The oil paintings of Patti OLEON are highly representational depictions of period interiors, gathered during recent travels to Budapest, Prague, Venice, Berlin, and Istanbul, yet, like a stage set before the opening of a play, these interiors are resolutely devoid of human habitation. Highly detailed, yet unfamiliar and unplaceable, her depictions of interiors incorporate the distortions resulting from photo-documentation with a hand-held camera, using available light, and shallow depth of field. She composes structures and intersections of light and form from sections of these spaces, and then faithfully paints, using old master techniques, what the camera records, including any oddities of reflected light, seeking the edge between realism and illusion, the tension between the known and the unidentifiable. Pervasive warm light creates an ambiguous, sensuous skin that contradicts the motionless, powerful void. The entire room becomes a still life, with a relationship between time and image echoing a Proustian sensibility.
Oleon’s paintings unsettle us, and yet sustain our interest . . . Opera upsets reality by symmetrically perfecting it, achieving an ideal in décor at the expense of habitability. We literally do not know where we stand relative to the image. The more that we accept what our eyes see, the more that our bodies feel ghostly.

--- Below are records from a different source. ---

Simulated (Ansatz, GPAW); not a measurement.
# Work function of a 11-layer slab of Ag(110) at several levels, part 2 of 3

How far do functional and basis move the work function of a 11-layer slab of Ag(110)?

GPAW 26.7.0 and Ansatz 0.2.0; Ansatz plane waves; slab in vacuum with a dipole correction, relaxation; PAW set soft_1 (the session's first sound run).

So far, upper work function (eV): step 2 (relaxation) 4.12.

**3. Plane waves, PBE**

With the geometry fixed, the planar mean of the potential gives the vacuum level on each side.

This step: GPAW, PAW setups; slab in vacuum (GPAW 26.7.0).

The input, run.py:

Modernism is proud to present its seventh one-person exhibition of paintings Patti OLEON. Oleon received both her B.A. and M.F.A from UCLA, from which she graduated Phi Beta Kappa and summa cum laude. She has been the recipient of numerous awards and grants, including the Guggenheim Foundation, Pollock Krasner Foundation Grant (twice), the Adolph and Esther Gottlieb Foundation Grant, Fulbright/DAAD Fellowship, Ford Foundation Grant, and an Ingram Merrill Foundation Grant.